“Great relationships are created, not discovered.” ~ Logan Ury,
Flashback: The situation before I picked up the book
I must confess that I was a socially inept person to some extent. The impact of this weakness was exacerbated whenever I went out for a date. Over-dependence on my ‘intelligence’ and my cocky expectation that women ought to like me because I was (and still am) smart were probably responsible for my initial dead ends in dating life. In addition to that, I believed that dressing well was only for shallow people (and not for philosophical dudes like me).
Though I don’t remember the exact moment when I dropped this prima donna attitude, I did improved on the empathy part from 2018 onwards. Gradually, I started dressing well. Slowly I learnt the meaning of ‘ghosting’, ‘bread-crumbing’, ‘casual dating’, ‘hookups’, ‘vibes’ and ‘rebound relationships’. All of these terms were absolutely new to me. For a guy who had derived relationship goals from Ramayana, all this stuff sounded like Greek and Latin when I cam across them for the first time.
I was amused when I came across women who were into zodiac shit and astrology. Though I judged and criticised such women, I failed to realise the larger problem I was up against. I had the misconception that once I found love, life would automatically become awesome.
The reality, however, is everything that matters (clarity about career, mental health, physical health, general satisfaction with oneself) needs to be in the right place for an individual to build a stable relationship. So, I worked on that for a couple of years before getting into the dating pool again.
Also, one needs to bounce off thoughts on such topics. So, I talked to my college senior. Initially, we used to talk about politics, careers, and our shared passion for writing. During our later conversations, I ended up talking about everything in my life during our conversations. I realised the importance of knowing the feminine perspective only during these conversations.

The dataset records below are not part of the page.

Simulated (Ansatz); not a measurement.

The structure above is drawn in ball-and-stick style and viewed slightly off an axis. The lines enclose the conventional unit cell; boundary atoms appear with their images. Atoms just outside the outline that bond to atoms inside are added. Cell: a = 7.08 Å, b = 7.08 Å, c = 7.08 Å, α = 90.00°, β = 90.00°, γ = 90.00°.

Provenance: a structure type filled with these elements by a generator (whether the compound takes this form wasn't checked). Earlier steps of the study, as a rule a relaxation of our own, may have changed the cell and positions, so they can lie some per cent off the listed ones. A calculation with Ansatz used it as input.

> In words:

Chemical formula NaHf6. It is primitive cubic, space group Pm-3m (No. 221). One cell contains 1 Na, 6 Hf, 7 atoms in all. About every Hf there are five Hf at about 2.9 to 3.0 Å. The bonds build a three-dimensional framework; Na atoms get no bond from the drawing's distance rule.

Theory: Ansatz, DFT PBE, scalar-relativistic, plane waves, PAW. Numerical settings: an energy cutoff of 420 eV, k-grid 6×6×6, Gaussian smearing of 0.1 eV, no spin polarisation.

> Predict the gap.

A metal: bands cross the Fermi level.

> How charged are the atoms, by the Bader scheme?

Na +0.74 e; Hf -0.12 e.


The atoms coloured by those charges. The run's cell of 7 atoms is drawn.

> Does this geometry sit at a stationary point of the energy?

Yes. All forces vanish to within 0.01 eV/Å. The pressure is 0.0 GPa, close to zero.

Eventually, after watching me crash through two breakups, my college senior recommended the book “How Not To Die Alone” by Logan Ury. The title sounded corny. I was not motivated to read the book. But then I thought about the alternative.
According to a survey, 93% of the dudes in India marry the girl identified by their family. A random sample from any part of India would still yield the same results.
When you mix a business deal with a ritualistic drama you get an Indian marriage. This system is what we call an “arranged marriage”. It would not be entirely wrong if we say that it is a pretty dehumanising process. But somehow it’s the norm. It is the lousiest way to find a partner, in my opinion. I was never gonna take that route anyway. So, I decided to budge and read “How Not To Die Alone“. I bought a copy on Kindle.
The actual reading experience.
Logan Ury has a stellar resume and has the experience of working at Hinge as a director of relationship science. “How Not To Die Alone” is written in a very simple and engaging tone. It is filled with stories from the author’s relationship coaching experiences and research findings.
“How Not To Die Alone” is a fascinating read because the author has a firm grasp of the behavioural science involved in dating. She clearly explains how social media, dating apps and the expansion of choices for individuals (who have not chosen an arranged marriage :P) have made it quite difficult for anyone to settle down with a person.
The paradox of choice, in a way, has reduced the percentage of people putting effort and thoughtfulness into their relationships. The explosion of cinematic content and corny storylines has also messed up people’s expectations in their dating lives. I am not sure how much it has affected me in the first place.
Anyway, I learned a few interesting frameworks from this book. These frameworks are quite helpful to anyone who is navigating the modern dating scene.
- Dating tendencies: People tend to be one among the three in their dating lives : romanticizers, maximisers and hesitaters. Romanticisers have unrealistic expectations from the relationship. Maximisers have unrealistic expectations from the other person. And hesitaters have unrealistic expectations from themselves.
- Attachment styles: This idea helps one gauge how secure or insecure a person is in the relationship. There are four types of attachment styles: Anxious, Avoidant, Disorganized and Secure. You can guess what these styles could be (or just google it).
- Love languages: This helped me realise that different people wish to be loved in different ways. They also express love in different ways. The five broad categories are : acts of service, spending quality time, physical touch, gifts and words of affirmation.
- Relation-shopping : People, who are maximisers tend to date multiple people to find the best match. It’s important to know where to draw the line and how it impacts emotions of people involved. It also prevents people from settling down for a good person when they meet one.
- Acceptable pet peeves and dealbreakers : One should not fuss over minor issues like bad texting grammar. It’s important to ensure that the other person is aligned on major issues like values, importance of career, location and the issue of procreation. If not, it’s a good idea to move on.
- Matching energies: It is a no-brainer. But I did realise that neither of the people in a relationship should go overboard/ move faster in the journey. Otherwise, everything breaks down.
- Ditching vs Hitching : If you believe that something isn’t working, how long should you be waiting for you to be sure that the relationship should end? Ditchers give up too soon which hitchers stay in too long. Both approaches are bad.
These are brief notes. If you wanna dig deep, you can google the terms or just read the book cover to cover.
Ury helps you understand how to pace a relationship and prioritise important traits in the long run. She explains how one can communicate and meet the right kind of people. Those who can bring happiness to your personal life. Overall, the book makes a lot of sense.
The world definitely needs a well-researched, readable book on the topic of relationships. The youth of this generation does need a dating coach in their lives. At least the ones with decent jobs. And I highly recommend this book to any single dude or single woman if they are struggling with modern dating.